Name	ChromaQueryTextRetriever
Path	<https://github.com/deepset-ai/haystack-core-integrations/tree/main/integrations/chroma>
Most common Position in a Pipeline	Before a `PromptBuilder` in a RAG Pipeline The last component in a semantic search Pipeline Before an `ExtractiveReader` in an ExtractiveQA Pipeline
Mandatory Input variables	“query”: a single query in plain-text format to be processed by the Retriever
Output variables	“documents”: a list of Documents

Overview

The ChromaQueryTextRetriever is an embedding-based Retriever compatible with the ChromaDocumentStore that uses the Chroma query API.
This component takes a plain-text query string in input and returns the matching documents.
Chroma will create the embedding for the query using its embedding function; in case you do not want to use the default embedding function, this must be specified at ChromaDocumentStore initialization.

Usage

On its own

This Retriever needs the ChromaDocumentStore and indexed Documents to run.

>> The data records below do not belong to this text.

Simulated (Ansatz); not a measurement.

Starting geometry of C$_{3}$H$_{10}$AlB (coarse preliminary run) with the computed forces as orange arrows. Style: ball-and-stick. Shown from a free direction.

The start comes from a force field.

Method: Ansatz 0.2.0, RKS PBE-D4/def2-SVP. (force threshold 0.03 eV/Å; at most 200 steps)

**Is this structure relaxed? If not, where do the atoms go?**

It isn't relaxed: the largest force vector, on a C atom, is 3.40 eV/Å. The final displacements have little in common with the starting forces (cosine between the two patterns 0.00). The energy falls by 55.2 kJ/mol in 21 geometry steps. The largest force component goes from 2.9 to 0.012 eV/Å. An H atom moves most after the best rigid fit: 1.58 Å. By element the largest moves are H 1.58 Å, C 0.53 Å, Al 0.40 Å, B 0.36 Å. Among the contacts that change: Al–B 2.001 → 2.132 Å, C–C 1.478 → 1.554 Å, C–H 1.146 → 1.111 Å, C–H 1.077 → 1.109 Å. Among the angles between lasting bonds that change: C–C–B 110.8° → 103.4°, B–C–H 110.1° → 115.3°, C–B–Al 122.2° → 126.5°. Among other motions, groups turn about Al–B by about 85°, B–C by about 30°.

from haystack_integrations.document_stores.chroma import ChromaDocumentStore
from haystack_integrations.components.retrievers.chroma import ChromaQueryTextRetriever

document_store = ChromaDocumentStore()

retriever = ChromaQueryTextRetriever(document_store=document_store)

# example run query
retriever.run(query = "How does Chroma Retriever work?")

In a Pipeline

Here is how you could use the ChromaQueryTextRetriever in a Pipeline. In this example, you would create two Pipelines: an indexing one and a querying one.

In the indexing Pipeline, the Documents are written into the Document Store.

Then, in the querying Pipeline, ChromaQueryTextRetriever gets the answer from the Document Store based on the provided query.

import os
from pathlib import Path

from haystack import Pipeline
from haystack.dataclasses import Document
from haystack.components.writers import DocumentWriter

from haystack_integrations.document_stores.chroma import ChromaDocumentStore
from haystack_integrations.components.retrievers.chroma import ChromaQueryTextRetriever

# Chroma is used in-memory so we use the same instances in the two pipelines below
document_store = ChromaDocumentStore()

documents = [
    Document(content="This contains variable declarations", meta={"title": "one"}),
    Document(content="This contains another sort of variable declarations", meta={"title": "two"}),
    Document(content="This has nothing to do with variable declarations", meta={"title": "three"}),
    Document(content="A random doc", meta={"title": "four"}),
]

indexing = Pipeline()
indexing.add_component("writer", DocumentWriter(document_store))
indexing.run({"writer": {"documents": documents}})

querying = Pipeline()
querying.add_component("retriever", ChromaQueryTextRetriever(document_store))
results = querying.run({"retriever": {"query": "Variable declarations", "top_k": 3}})

for d in results["retriever"]["documents"]:
    print(d.meta, d.score)